This is the Church writing to you. We have been trying to reach you for decades, although admittedly with little to no success. We have tried all kinds of methods to connect with you. We have dumped our traditional service, fired our organists and replaced them with a praise band leader and more edgy music. Still, you do not come. We have put away our suits and ties and dress more casually, yet you still do not come. We have moved our worship service out of the sanctuary into the gym, added mood lighting changed worship time to later on Sunday, and still, you do not come. We have abandoned the assigned Scripture readings for Sunday and replaced them with sermon series more in touch with today’s challenges and you know what happened?  You still did not come. So this is an open letter to Millennials with a simple plea. Help us figure you out.

Signed,

The Frustrated Church

Maybe this letter could appear in your local newspaper as you feel this frustration. How do we reach what some have called the “Lost Generation?” I pray this blog today will give you some insights. It is based on some very telling research from the Barna Group.

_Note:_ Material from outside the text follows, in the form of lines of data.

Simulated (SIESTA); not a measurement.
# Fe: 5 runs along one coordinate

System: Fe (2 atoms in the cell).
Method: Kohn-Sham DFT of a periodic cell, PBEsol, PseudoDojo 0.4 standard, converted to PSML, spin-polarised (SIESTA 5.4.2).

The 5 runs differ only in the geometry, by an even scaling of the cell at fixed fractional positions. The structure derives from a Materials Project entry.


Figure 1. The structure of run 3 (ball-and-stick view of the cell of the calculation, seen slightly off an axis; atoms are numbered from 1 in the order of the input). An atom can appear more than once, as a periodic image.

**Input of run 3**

In a study about Millennials, the Barna Group uncovered some key details:

  • The unchurched segment among Millennials has increased in the last decade, from 44% to 52%, mirroring a larger cultural trend away from churchgoing among the nation’s population.
  • Nearly six in ten (59%) of young people who grow up in Christian churches end up walking away from either their faith or from the institutional church at some point in their first decade of adult life.
  • Third, when asked what has helped their faith grow, “church” does not make even the top 10 factors. Instead, the most common drivers of spiritual growth, as identified by Millennials themselves, are prayer, family and friends, the Bible, having children, and their relationship with Jesus.

Now you may look at this information and come away feeling even more hopeless than before. Well, fear not, hopefully, this blog will give you five simple things, within the capabilities of your local congregation, that will not bust your budget yet still make a kingdom impact with that lost generation every congregation is seeking to connect with. So do I have your attention now? Good, here is why you should be encouraged. From the Barna research:

About one-quarter of 18- to 29-year-olds are practicing Christians, meaning they attend church at least once a month and strongly affirm that their religious faith is very important in their life. A majority of Millennials claim to pray each week, one-quarter say they’ve read the Bible or attended a religious small group this week, and one in seven have volunteered at a church in the past seven days.

The Top Three Reasons the Research Says They Attend Church:

54% To be closer to God
31% To learn more about God
16% See the church as God’s hands and feet in the world
So in good Lutheran fashion what does this mean?

  1. Make room for meaningful relationships.

The first factor that will engage Millennials at church is as simple as it is integral: relationships.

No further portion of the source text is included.